2000 and Whine

Two weeks until Christmas and I feel about as festive as an undertaker in Ungava.
Dark when I wake up, dark when I get home. All my good intentions to walk in are dashed. I have a bucket full of excuses, the weather, my shoes, the time, when I get to Battersea Bridge and that number 19 is nudging its way into the traffic I’ve whipped out my Freedom Pass, negotiated the stairs and taken my seat at the front of the bus before the ding-ding of the bell has been dung.
The rain lashed the windows this morning. I could barely see the displays in Gucci, Fendhi and Louis Vuitton. Not that it mattered I can barely fit into my dungarees let alone a Chanel chemise.
LBC Towers was an adjustment as all my team are on holiday. Breaking in a new bunch requires patience and trust It’s as difficult for them as it is for me.
Today we pulled off teenage terminations, airport runways and climate change finishing off with hair loss from stress. All my co-workers were fab – WELL DONE US.
After the show I made a couple of calls declined dinner at The Ivy and a film at The Charlotte Street Hotel and set off home. I need a little time for my self as the rest of the week is chokka.

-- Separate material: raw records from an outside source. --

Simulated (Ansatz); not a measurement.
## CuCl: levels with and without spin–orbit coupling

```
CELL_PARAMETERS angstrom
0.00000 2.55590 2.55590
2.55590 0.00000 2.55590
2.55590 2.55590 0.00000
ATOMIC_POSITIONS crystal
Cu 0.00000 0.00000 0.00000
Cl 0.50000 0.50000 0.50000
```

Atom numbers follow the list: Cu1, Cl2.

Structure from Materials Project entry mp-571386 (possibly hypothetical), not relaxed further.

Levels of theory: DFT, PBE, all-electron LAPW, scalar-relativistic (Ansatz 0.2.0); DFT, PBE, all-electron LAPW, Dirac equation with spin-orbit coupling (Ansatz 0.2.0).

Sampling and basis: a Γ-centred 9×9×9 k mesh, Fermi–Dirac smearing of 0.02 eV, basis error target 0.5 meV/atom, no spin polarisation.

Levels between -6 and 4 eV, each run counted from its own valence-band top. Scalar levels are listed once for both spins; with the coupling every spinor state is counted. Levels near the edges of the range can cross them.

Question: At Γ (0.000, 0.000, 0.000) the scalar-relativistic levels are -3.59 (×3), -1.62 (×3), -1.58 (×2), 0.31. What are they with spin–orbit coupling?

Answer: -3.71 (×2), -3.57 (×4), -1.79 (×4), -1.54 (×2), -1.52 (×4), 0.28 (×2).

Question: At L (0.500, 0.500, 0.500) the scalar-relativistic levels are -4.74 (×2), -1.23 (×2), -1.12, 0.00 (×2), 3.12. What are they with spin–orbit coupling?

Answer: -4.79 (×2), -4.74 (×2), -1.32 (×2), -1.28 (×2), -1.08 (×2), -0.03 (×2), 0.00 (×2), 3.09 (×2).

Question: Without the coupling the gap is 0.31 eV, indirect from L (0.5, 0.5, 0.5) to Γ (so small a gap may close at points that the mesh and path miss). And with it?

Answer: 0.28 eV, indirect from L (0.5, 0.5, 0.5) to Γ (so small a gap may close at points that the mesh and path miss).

I put up my umbrella, which raged against the gale blowing in from The Haymarket. Walked through to Piccadilly and waited for the Number 19. Making snap decisions is what I’m good at so instead of hanging around in the rain with Italian Tourists I took the number 22 to Beaufort Street battled over the Bridge dodging painful rain. My umbrella blew inside out, the bottoms of my trousers dragged in the puddles and the back of my neck froze. The Thames was high, active and belicose.
My lovely Mrs. L had been to ‘do’, the carpet vacuumed, the floor washed and the pillows plumped. The flat felt neat and homely.
Jim arrived back having dodging big traffic from Hammersmith. On his motor bike it only takes half and hour to get to the Lyric from here.
I made cabbage soup. Sweated onion and garlic, added one whole Savoy cabbage, one slice of bacon, some left over ham, two fancy stock cubes and water to cover. I threw in some delicious sausages as well. The last thing to go into the bubbling broth was freshly cracked black pepper and caraway seeds. It smelt like a kitchen in Kiev.
It’s now 21.40 Jim’s watching LIFE, David Attenbrough’s voice as soothing as buttercup linctus. Laurie and Jessie are in bed, the cat ‘Cashmere’ is curled up between them. I made fried rice with pomegranate molasses as an accompaniment. Bowl after bowl went down a treat in front of Corrie. I made enough to feed a company of wolves, or should I say thespians, there’s not one grain of rice left. Well that’s actors and children of actors for you….
I long for some respite from the inside of my head. It helps knowing that John Lennon went through a patch when he got depressed about being fat, wrote some killer songs and got through it.
I’m not going to write songs but I am going to do some work on the memoir.
Well why not by the time it gets published it will be a posthumous success and all the kids will have money to pay off their student loans.
This year it’s goats, watering wells and education in Ethiopia for Yuletide, better that than a scented candle that costs the price of a school house in Addis Abada.
There was a geezer on University Challenge called Christopher Christmas – why would you do that to a child? Although to be fair they probably knew what they were doing that Mr. & Mrs. Christmas. It could have been worse they could have called him
Meredith.
‘No, we call him Merry for short.’ shouts Mrs. Christmas over the mince pies.
I can talk our daughter sounds like a Jewish Country and Western singer, thank God she’s abbreviated herself to BBBywater.
so on tht nt ill sy gdnght.

3 thoughts on “2000 and Whine”

  1. That’s nothing, my cousin went to school with someone called Veronica Monica McGonigle.
    Jeni, read your Eckhart Tolle New Earth (I’m sure you’ve got him) and your mind will be emptied. Yoga as well.
    Anyway you’re luvlyjubbly,
    Night night
    Fee
    xx

  2. Jeni, I love reading your blog, I love your ‘human-ness’, your vulnerability.
    And I know this is just a very temporary blip. You are wonderful exactly as you are! (as I am too,I have to remember that.)
    I am so looking forward to reading your autobiography, you write with such ease, your words are a joy to read.